Why?

As 2006 comes to a close, this has been the worst of years for the Iraqi people (the vast majority of whom now believe that life was better before the 2003 invasion.) The most moving reflection I’ve read for some time is by the female Iraqi blogger, Riverbend. Her anger, attitude and understanding is far more powerful than any Western journalist could muster:

You know your country is in trouble when:

1. The UN has to open a special branch just to keep track of the chaos and bloodshed, UNAMI.

2. Abovementioned branch cannot be run from your country.

3. The politicians who worked to put your country in this sorry state can no longer be found inside of, or anywhere near, its borders.

4. The only thing the US and Iran can agree about is the deteriorating state of your nation.

5. An 8-year war and 13-year blockade are looking like the country’s ‘Golden Years’.

6. Your country is purportedly ‘selling’ 2 million barrels of oil a day, but you are standing in line for 4 hours for black market gasoline for the generator.

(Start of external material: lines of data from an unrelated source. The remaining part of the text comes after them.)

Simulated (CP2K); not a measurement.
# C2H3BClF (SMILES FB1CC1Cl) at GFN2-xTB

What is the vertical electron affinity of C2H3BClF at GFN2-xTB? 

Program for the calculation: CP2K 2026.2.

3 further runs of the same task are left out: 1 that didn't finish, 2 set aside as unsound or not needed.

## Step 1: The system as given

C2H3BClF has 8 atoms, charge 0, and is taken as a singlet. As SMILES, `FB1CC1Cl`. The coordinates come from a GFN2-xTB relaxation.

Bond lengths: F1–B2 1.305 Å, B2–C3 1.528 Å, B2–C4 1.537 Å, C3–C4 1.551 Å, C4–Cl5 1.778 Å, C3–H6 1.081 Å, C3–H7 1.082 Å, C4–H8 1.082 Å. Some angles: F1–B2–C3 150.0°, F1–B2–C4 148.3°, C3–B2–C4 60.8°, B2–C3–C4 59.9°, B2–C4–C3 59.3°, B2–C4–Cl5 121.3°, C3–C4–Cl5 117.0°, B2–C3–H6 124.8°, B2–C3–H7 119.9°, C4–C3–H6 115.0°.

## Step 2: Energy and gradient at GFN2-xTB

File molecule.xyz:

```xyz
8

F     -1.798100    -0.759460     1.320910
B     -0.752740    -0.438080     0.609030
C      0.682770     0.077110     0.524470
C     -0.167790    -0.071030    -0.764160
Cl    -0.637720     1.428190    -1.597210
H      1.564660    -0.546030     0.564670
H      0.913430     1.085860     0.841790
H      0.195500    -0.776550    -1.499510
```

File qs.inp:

7. For every 5 hours of no electricity, you get one hour of public electricity and then the government announces it’s going to cut back on providing that hour.

8. Politicians who supported the war spend tv time debating whether it is ‘sectarian bloodshed’ or ‘civil war’.

9. People consider themselves lucky if they can actually identify the corpse of the relative that’s been missing for two weeks.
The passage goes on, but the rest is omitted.